Attendance of a director at a meeting shall constitute a waiver of notice of
such meeting and waiver of any and all objections to the place of the meeting,
the time of the meeting, or the manner in which it has been called or convened,
except when a director states, at the beginning of the meeting, any objection to
the transaction of business because the meeting is not lawfully called or
convened.

     Neither the business to be transacted at, nor the purpose, of any regular
or special meeting of the Board of Directors need be specified in the notice of
waiver of notice of such meeting. A majority of the directors present, whether

                                       6

<PAGE>

or not a quorum exists, may adjourn any meeting of the Board of Directors to
another time and place. Notice of any such adjourned meeting shall be given to
the directors who were not present at the time of the adjournment, and unless
the time and place of adjourned meeting are announced at the time of the
adjournment, to the other directors. Meetings of the Board of Directors may be
called by the chairman of the board, by the president of the corporation or by
any two directors.

     Members of the Board of Directors may participate in a meeting of such
board by means of a conference telephone or similar communications equipment by
means of which all persons participating in the meeting can hear each other at
the same time. Participation by such means shall constitute presence in person
at a meeting.

     Section 13. Action Without a Meeting. Any action, required to be taken at a
meeting of the Board of Directors, or any action which may be taken at a meeting
of the Board of Directors or a committee thereof, may be taken without a meeting
if a consent in writing, setting forth the action so to be taken, is signed by
such number of the directors, or such number of the members of the committee,
as the case may be, as would constitute the requisite majority thereof for the
taking of such actions, is filed in the minutes of the proceedings of the board
or of the committee. Such actions shall then be deemed taken with the same force
and effect as though taken at a meeting of such board or committee whereat all
members were present and voting throughout and those who signed

                                       7

<PAGE>

such action shall have voted in the affirmative and all others shall have voted
in the negative. For informational purposes, a copy of such signed actions shall
be mailed to all members of the board or committee who did not sign said action,
provided however, that the failure to mail said notices shall in no way
prejudice the actions of the board or committee.

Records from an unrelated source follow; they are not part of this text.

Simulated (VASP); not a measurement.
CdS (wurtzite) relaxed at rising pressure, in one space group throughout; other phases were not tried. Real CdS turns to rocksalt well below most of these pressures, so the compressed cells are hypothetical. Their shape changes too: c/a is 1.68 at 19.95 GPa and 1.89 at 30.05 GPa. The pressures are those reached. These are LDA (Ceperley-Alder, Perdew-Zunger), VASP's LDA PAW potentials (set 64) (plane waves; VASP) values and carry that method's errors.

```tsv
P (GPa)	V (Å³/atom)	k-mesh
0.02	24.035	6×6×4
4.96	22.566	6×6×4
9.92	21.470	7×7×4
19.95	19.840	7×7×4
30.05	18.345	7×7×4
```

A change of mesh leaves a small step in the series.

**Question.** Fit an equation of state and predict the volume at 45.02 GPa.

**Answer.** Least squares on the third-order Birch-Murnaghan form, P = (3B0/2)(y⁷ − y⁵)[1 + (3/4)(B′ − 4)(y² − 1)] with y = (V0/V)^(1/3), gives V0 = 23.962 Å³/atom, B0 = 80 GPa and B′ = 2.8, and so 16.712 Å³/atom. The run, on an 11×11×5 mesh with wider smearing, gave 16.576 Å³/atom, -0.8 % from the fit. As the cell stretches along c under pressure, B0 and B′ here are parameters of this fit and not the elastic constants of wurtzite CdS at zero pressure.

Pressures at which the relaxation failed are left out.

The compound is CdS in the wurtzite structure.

                             ARTICLE III. OFFICERS
                             ---------------------
     Section 1. Officers. The officers of this corporation shall consist of a
president, a secretary and a treasurer, each of whom shall be elected by the
Board of Directors. Such other officers and assistant officers and agents as may
be deemed necessary may be elected or appointed by the Board of Directors from
time to time. Any two or more offices may be held by the same person.

     Section 2. Duties. The officers of this corporation shall have the
following duties:

     The President shall be the chief executive officer of the corporation,
shall have general and active management of the business and affairs of the
corporation subject to the directions of the Board of Directors, and shall
preside at all meetings of the shareholders and Board of Directors.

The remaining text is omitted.